Wednesday, May 6, 2009


I've spent every afternoon this week at the Smithsonian American Art Museum and thoroughly enjoyed all fourteen hours so far. Monday Husband and I went to an exhibition called, 1934 A New Deal For Artists and we both came away thoroughly impressed. I feel like it has created the filter through which a lot of the subsequent galleries, articles etc. that I have been absorbing this week are experienced.

The exhibit was comprised of artists who were part of FDR's Public Works of Art Program designed to give work to down and out artists of the depression, but also to, "furnish work for unemployed artists for the "decoration, beautification and genderal embellishment of public buildings, to choose quality artworks that depicted the American scene, and to increase the public's interest in art by placing art in public buildings." In a more global way, it really gave me a sense for America in the 1930s and 40s; what they cared about, what they thought about etc. The picture depicted a sense of hope and a sense of joy, though it was simple joy, not the fleeting joy that ravishing in extravagance brings. It seemed pure.

The project was headed up by Edward Bruce, under the United States Treasury Department and paid for the Civil Works Administration. About the program he said, "The PWAP has been a recognition of the value of culture and the arts in American life. It is a significant example of the President's desire to give the people of the country 'a more abundant life.'"

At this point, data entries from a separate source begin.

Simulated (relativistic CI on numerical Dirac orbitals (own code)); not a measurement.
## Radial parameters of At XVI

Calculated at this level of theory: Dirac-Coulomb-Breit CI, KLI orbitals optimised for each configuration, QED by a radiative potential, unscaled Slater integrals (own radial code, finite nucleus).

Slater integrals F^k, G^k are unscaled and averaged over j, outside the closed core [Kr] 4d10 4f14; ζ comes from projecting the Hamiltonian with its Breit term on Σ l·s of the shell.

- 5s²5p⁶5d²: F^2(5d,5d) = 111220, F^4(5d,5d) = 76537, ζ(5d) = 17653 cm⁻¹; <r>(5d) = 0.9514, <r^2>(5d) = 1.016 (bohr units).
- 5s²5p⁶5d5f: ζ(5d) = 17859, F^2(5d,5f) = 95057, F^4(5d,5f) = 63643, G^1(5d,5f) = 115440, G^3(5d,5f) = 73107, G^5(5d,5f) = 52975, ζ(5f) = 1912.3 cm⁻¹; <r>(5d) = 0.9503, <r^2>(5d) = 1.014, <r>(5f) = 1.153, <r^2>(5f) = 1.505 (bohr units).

The phrase "a more abundant life" really stuck with me. It suddenly gave art so much value again. Not a monetary value, but a deep, stick to your ribs, nearly palpable value that simply can't be attained any other way. It was like art in America could have died, and these artists were determined not to let that happen. They worked voraciously. Over 3,000 artists nationwide produced 15,663 works of art in just six months. One of the artists, Harry Gottlieb reporting his experience to Edward Bruce said, "Every artist... is so keyed up to the importance of the situation, amounting practically to a revolution for him, that he is without exception putting every ounce of energy and creative ability into his work as never before."

I felt so revitalized and inspired as an artist by the exhibit. I loved that even in a time of economic unsurity (sound familiar?) art wasn't put on the back burner, but seen as a vital means of enriching lives and giving Americans a sense of what they were living for.